COUNTER-TERRORISM agencies are now almost certain suicide bomber Salman Abedi did not act alone and are investigating a terror “network”.

At least six people in the UK have now been arrested in connection with the attack in Manchester on Monday night that left left 22 dead and more than 60 injured.

One of those detained by police is Ismael, Abedi’s older brother.

In Libya, the bomber’s father, Ramadan, and younger brother, Hashem, have been also been arrested.

Hashem, 20, was reportedly arrested in the capital Tripoli on suspicion of having links with Daesh. Authorities believe he was about to carry out an attack.

Earlier in the day Ramadan had denied Salman was linked to militants or the bombing, saying his family “aren’t the ones who blow up ourselves among innocents”.

He said his son sounded “normal” when he last spoke to him five days ago, adding that Abedi had visited Libya a month-and-a-half ago.

There were reports that members of the public tried to blow the whistle on Abedi several years ago.

An unnamed Muslim community worker told the BBC two people who knew the attacker at college had contacted police after he made statements “supporting terrorism” and expressing the view that “being a suicide bomber was OK”.

US officials reportedly claimed the bomber’s family had warned security services that he was "dangerous".

The 23-year-old’s attack at the Ariana Grande concert on Monday night was the deadliest assault in the UK since the July 7 attacks in London in 2005. He detonated a homemade device packed with nuts and bolts, which exploded in the Manchester Arena’s foyer as thousands of young people were leaving.

On Wednesday afternoon, Greater Manchester Police Chief Constable Ian Hopkins said the level of activity in the investigation was “intense” and continuing “at pace”.

Asked if officers were looking for the person who made the bomb, he said: “I think it’s very clear that this is a network that we are investigating and as I’ve said, it continues at pace, this extensive investigation is going on and activity is taking place across Greater Manchester as we speak.”

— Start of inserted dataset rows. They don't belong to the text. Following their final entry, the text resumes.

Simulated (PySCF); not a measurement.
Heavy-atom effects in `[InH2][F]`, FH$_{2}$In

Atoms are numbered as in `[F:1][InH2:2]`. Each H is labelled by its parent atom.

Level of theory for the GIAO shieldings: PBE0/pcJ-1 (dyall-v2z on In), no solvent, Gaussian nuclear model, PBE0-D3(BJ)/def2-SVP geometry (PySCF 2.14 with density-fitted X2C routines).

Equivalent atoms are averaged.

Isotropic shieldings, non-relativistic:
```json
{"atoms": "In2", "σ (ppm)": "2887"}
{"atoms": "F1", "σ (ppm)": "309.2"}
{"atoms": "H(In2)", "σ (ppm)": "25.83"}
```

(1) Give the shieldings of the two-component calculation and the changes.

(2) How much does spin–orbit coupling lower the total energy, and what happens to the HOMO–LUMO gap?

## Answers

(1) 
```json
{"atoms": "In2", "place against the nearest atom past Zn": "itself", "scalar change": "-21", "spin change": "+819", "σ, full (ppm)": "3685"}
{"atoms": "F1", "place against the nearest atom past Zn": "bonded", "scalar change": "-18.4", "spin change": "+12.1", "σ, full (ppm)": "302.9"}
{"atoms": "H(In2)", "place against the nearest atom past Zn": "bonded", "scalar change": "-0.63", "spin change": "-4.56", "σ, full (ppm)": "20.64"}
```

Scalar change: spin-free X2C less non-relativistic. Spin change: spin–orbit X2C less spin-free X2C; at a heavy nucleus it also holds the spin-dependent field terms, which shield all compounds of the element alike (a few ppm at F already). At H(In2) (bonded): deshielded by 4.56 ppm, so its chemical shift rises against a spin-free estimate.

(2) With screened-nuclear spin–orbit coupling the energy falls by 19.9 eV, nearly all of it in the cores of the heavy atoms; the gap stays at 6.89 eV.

Information leaked to the New York Times by US security agencies showed that most of those killed were around the bomber, whose upper torso was “heaved outside the lethal ring toward the Manchester Arena entrance.”

The paper says this is an indicator of a “powerful, high-velocity charge, and of a bomb in which its shrapnel was carefully and evenly packed”, It goes on to say authorities found a Yuasa 12-volt, 2.1 amp lead acid battery at the scene, which will have been used as the detonator. Normally for used powering emergency lighting, this £20 battery is said to be significantly more powerful than batteries often seen in backpack bombs or suicide vests.

The apparent detonator, which British law enforcement officials said was carried in the bomber’s left hand, is also unusual for a manual detonator in a suicide device, in that it appears to have contained a small circuit board soldered inside one end.

The former University of Salford student was born in Manchester to Libyan parents, and travelled to the Middle East frequently. He was involved in gangs and, according to friends, became increasingly religious.

A former classmate of Abedi’s told the BBC that he was a “very jokey lad” but also “very short-tempered” and would get angry at “the littlest thing”.

The man, who did not want to be identified, said Abedi was “away at random times throughout the year”.

He did not know if Abedi was abroad or playing truant because he hung around “the wrong crowd and was very, very gullible”.

The man said that, before leaving the school in 2011, Abedi became “more and more religious” and this might explain why he cut ties with former classmates.

France’s interior minister claimed that the bomber was also believed to have travelled to Syria and claimed he had “proven” links with Islamic State; Gerard Collomb told French television that both British and French intelligence services had information that the attacker had been in Syria.

He added: “We only know what the British investigators have told us. He was a British national of Libyan origin, he grew up in Great Britain.

“All of a sudden he travelled to Libya and then most likely to Syria, became radicalised and decided to commit this attack.”

Though Daesh claimed responsibility for Monday night’s operation, there are few indications the extremist group knew of Abedi or knew that the attack was going ahead.

Prime Minister Theresa May will chair a meeting of the government’s Cobra emergency committee in Whitehall this morning, said Downing Street. The meeting, bringing together senior ministers, officials, police and security agencies, will be the fourth Cobra gathering to deal with the Manchester bombing.